You’ve been putting it about that those of us who voted No in last week’s referendum have been tricked by the vow from the three pro-UK parties. That’s a bit of a presumption, to be honest. It assumes, to start with, that all of the 55% who opposed independence did so purely on the basis of a slightly inept Vow from the pro UK party leaders.
That Vow will be kept. We will get the powers promised. The parties are unlikely to fail, given that their own future depends on them doing so. Yes, the waters were muddied with Cameron deciding to choose the moment to pick a fight with Ed Miliband to overshadow his Conference. While I might not be pleased about that, it’s irrelevant to what’s happening in Scotland. We’ve had it from Miliband, we’ve had it from Downing Street and we know that Danny Alexander has been kicking some Tory backside to ensure that new Scottish powers are not dependent on the more complex English issues being sorted out.
You know all this, of course. You also knew on Friday that you were lying to the Scottish people when you said that Cameron had reneged on the promise that there would be a Second Reading of the Bill by 27th March. That was never part of the deal. It was always going to be debated after the General Election.
I suppose it was too much to ask that you would actually act like a First Minister to the whole country which you have divided. You have personally come out with this divisive Team Scotland stuff. You have sat by while members of your party, included elected representatives, have said things like you are a bad parent if you vote No, that Alistair Carmichael is a “supposed Scot”. You have allowed a senior person in the Yes movement to threaten a Day of Reckoning against opponents. These are the things that fuelled the abuse that many No campaigners, 46% of us, experienced on the ground. On Friday, you could have said something that brought us all together. Instead you stoke up further division in a thinly veiled and cynical attempt to create political capital for your successor.

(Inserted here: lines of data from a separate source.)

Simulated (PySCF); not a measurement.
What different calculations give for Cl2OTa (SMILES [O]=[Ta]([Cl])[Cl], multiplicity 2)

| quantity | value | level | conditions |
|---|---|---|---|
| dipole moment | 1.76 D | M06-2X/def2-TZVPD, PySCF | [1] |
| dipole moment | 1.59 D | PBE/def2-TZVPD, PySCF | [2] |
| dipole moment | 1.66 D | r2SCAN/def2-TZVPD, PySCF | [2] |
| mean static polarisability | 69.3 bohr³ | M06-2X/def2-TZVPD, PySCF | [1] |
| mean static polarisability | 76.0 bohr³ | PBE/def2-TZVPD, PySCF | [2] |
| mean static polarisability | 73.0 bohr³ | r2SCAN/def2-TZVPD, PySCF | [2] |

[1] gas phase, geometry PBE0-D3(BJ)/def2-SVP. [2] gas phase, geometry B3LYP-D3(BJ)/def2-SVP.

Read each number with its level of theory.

If you can’t act as First Minister for the whole country, then it is right that you should resign.
Be in no doubt, I voted No primarily because of the horribly divisive nature of your campaign and the fact that you were making promises about the currency, about EU membership that you just couldn’t keep. I voted No because of the destabilising threats you made not to take debt and to blockade our fishing waters if you didn’t get your way. I voted No because you didn’t take my concerns seriously and come up with some convincing answers.
I voted No because I think it makes sense to make some decisions at a UK level. I voted No because the UK might not be perfect but it has delivered the best health care service in the world, it’s leading the world on tackling violence against women and girls and providing humanitarian aid.
I voted No because the last thing I wanted to do was to give your illiberal party counter-terrorism powers when you have a Justice Secretary who has put armed police on the street against the wishes of local communities, who has no respect for human rights and who is perfectly comfortable with unregulated stop and search. If the record of the coalition government was relevant, then so was yours.
Most of all, I voted No because I didn’t see how we could really make things better for the poorest and most vulnerable in our society while playing Chicken with their currency and when respected independent organisations said we’d have to find an extra £6 billion a year just to fund the services we currently have.
You should be stating very clearly that the referendum, which your government was in charge of, was conducted with scrupulous propriety, that the videos purporting to show electoral fraud are wrong. You should be showing willing to work with the UK Parliament, to put your ideas forward for more powers. I never thought the three parties should stitch it up between themselves. I always thought the SNP should be part of the process and civil society and ordinary people too. But you only seem interested in prolonging the agony and division. You don’t seem to have any interest in leading one nation. If the SNP is going to regain the trust of the majority of the nation, your successor will have to show willing to do so.
The way you have behaved throughout the campaign and since the very decisive result has shaken my faith in the SNP. I’ve always been relaxed about an independence referendum. In fact, I made a mad dash from Perth to Edinburgh in 2007 in a vain attempt to persuade Liberal Democrat MSPs to agree to it. Now that I’ve seen what you were going to do, to portray people who don’t agree with independence as somehow not proper Scots, I’m thinking for the first time that I might have been wrong then.
And now you’re apparently telling us that we don’t even need another referendum to be independent.
I’d hoped the SNP was now going to spend the last year and a half of its term solving the problems that caused people to vote Yes, to tackle the poverty and housing. Your government has cut the budget for social housing. You need to start thinking about what you can do with the powers you have to make their lives better. If you did that, you would get a lot of people who voted No onside too, because we care about these things too.
When I think what Labour and the Liberal Democrats achieved together, free personal care, fair votes for local government, free eye and dental checks, land reform which empowers individuals and communities, it looks so much more impressive and transformative than anything the SNP has done in 7 years. Time to stop complaining about what you can’t do and get on with the things you can. I won’t be holding my breath.